The agency has six branches, each responsible for maintaining a different aspect of security. The overall head of Amniya in Iraq and Syria is a former Saddam-era intelligence officer from Fallujah called Ayad Hamid al-Jumaili, who joined the Sunni insurgency after the USled invasion and now answers directly to Baghdadi, according to Hashimi, the analyst. A vice squad known as Hisba enforces order on the streets. Hisba officers punish everyone from cigarette traders to women not fully covered.

They also run a network of informants, placing children such as 14-year-old Mohannad in mosques and markets, and women at funerals and family gatherings, according to residents of Mosul. “The work of these children is rewarded with gifts or small cash prizes,” said the former intelligence officer. “Women, on the other hand, are recruited mostly from (Islamic State) families and they gather information for no reward.” The repression has become so intense in Mosul, residents said, people have revived a phrase used in Saddam’s era: “The walls have ears.” Interviews with 35 men who recently escaped from Islamic State-held villages around Mosul offer rare details of what is happening inside Islamic State territory. Reuters sat in on debriefings of the men by Staff Lieutenant Colonel Surood Abdel Salal, a Kurdish intelligence official at a base behind the frontline south of Erbil.
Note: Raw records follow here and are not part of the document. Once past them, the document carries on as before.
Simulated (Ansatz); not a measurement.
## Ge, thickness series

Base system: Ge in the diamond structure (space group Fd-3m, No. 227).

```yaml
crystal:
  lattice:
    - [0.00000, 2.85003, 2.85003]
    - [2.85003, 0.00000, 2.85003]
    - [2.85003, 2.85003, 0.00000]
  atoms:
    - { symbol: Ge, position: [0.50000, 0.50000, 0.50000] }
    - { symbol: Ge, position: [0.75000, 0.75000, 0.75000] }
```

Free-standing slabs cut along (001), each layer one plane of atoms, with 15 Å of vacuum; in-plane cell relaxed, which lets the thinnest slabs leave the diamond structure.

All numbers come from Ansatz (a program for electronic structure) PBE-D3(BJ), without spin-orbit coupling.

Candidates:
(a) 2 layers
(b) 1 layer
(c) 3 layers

Most of those questioned were former members of the Iraqi security forces defeated by Islamic State in Mosul. The 35 men described a life of increasing deprivation under Islamic State and a climate of paranoia in which they could trust no-one, even their own relatives. One man in Mosul told Reuters his brother had been executed in early October after he cursed Islamic State and the Caliphate while arguing with his son, who wanted to join the group.